"Odd but hopeful" is how C. Ben Mitchell, an assistant professor of bioethics and contemporary culture at Trinity International University, describes a coalition he's a part of. Feminists, environmentalists, and evangelicals—for different reasons—share the same concern about the potential of nanotechnology to alter the human species. Mitchell and C. Christopher Hook, author of this issue's cover story, strategize ways to prevent disaster with their strange bedfellows at the Institute for Bioethics and the Human Future at the Illinois Institute of Technology. Christianity Today associate editor Agnieszka Tennant talked with Mitchell about his ambivalence toward nanotechnology.
What does it mean to be human?
It's to be an imager of God. That term is not shorthand for capacities that humans possess, like reason, will, or awareness of self. Image of God is a status of being that we hold; it's ontological.
At what point might we be in danger of losing our humanity?

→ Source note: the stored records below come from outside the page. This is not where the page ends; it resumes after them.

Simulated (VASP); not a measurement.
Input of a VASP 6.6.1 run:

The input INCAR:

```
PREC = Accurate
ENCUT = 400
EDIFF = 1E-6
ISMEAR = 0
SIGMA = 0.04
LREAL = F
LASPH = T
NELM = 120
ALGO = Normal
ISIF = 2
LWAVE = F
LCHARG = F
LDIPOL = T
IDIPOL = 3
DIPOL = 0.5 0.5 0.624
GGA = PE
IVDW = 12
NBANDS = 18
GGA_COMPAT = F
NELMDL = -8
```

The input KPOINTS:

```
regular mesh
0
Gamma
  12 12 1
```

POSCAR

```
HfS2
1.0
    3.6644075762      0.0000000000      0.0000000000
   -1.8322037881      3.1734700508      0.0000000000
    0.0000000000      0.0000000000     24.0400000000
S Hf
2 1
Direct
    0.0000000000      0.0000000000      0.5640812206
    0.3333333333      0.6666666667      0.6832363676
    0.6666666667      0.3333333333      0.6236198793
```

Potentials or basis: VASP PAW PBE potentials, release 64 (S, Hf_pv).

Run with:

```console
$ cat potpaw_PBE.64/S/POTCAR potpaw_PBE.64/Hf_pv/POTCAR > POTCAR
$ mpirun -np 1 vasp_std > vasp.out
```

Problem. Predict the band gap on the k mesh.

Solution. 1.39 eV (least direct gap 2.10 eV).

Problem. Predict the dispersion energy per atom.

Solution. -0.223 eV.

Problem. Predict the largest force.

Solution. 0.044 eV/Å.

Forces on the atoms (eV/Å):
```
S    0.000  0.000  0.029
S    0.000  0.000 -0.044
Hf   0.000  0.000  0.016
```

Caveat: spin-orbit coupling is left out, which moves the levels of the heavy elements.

From conception through eternity human beings persist as human beings. It could only be through altering what it means to be an imager of God that you can alter what it means to be human.
I admit that I don't know entirely how or if one could alter the image of God, but I think that there are threats to that. I don't believe that everything that's important about being human goes on in the head. If, however, scientists could ever remove the brain and preserve the body, they will have violated the human. This may not mean that they have destroyed the human, of course.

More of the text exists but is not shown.